Priming for Printing

Up until this point, your "book" hasn't really been a book at all -- it has been a manuscript. The next step is to convert this manuscript into a printable form -- the baseline for what will actually become a physical book.

This is far easier today than it has ever been before. With a decent PC and the right desktop publishing software, you can create a printer-ready book in digital form. With this software, you can adjust margins and font size to get at your desired page count.

You can't simply send the printer a formatted Microsoft Word Document, because that type of word processing program isn't designed with the necessary print drivers to use a printing press. Instead, you need to format your book with one of two programs: Quark Xpress or Adobe Pagemaker. The software itself isn't cheap, and there's a steep learning curve, but a computer literate person can make a go at it with relative ease.

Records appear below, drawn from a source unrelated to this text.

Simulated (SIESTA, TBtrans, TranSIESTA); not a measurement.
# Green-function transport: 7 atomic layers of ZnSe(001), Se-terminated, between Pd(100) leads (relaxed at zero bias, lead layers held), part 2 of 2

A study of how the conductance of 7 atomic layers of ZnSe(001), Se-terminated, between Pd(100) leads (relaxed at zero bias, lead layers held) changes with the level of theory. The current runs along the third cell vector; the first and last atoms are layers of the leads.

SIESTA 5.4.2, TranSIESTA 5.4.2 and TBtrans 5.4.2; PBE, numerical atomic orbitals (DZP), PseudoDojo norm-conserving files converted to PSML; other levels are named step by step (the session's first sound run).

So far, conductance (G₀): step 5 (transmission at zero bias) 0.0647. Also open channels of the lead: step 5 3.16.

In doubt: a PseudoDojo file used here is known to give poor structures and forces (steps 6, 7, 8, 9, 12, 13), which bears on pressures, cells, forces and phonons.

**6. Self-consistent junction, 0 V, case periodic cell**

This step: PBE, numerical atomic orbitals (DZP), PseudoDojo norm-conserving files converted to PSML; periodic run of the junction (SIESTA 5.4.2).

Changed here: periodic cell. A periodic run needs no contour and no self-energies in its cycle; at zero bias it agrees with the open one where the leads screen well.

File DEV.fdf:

You also can't use one of the fonts that comes with your word processing program. For print-ready material, you need a Postscript font, coupled with Postscript print drivers.

To incorporate illustrations, you'll need a high quality computer scanner and a quality graphics program, like Adobe Photoshop, to get it ready for print.

With your desktop publishing program, you actually put together every single page of the book. Then you save all of this to a CD -- the desktop publishing file, the file for the font you used, and all the graphic files. This is your book, in digital form, ready for the printers.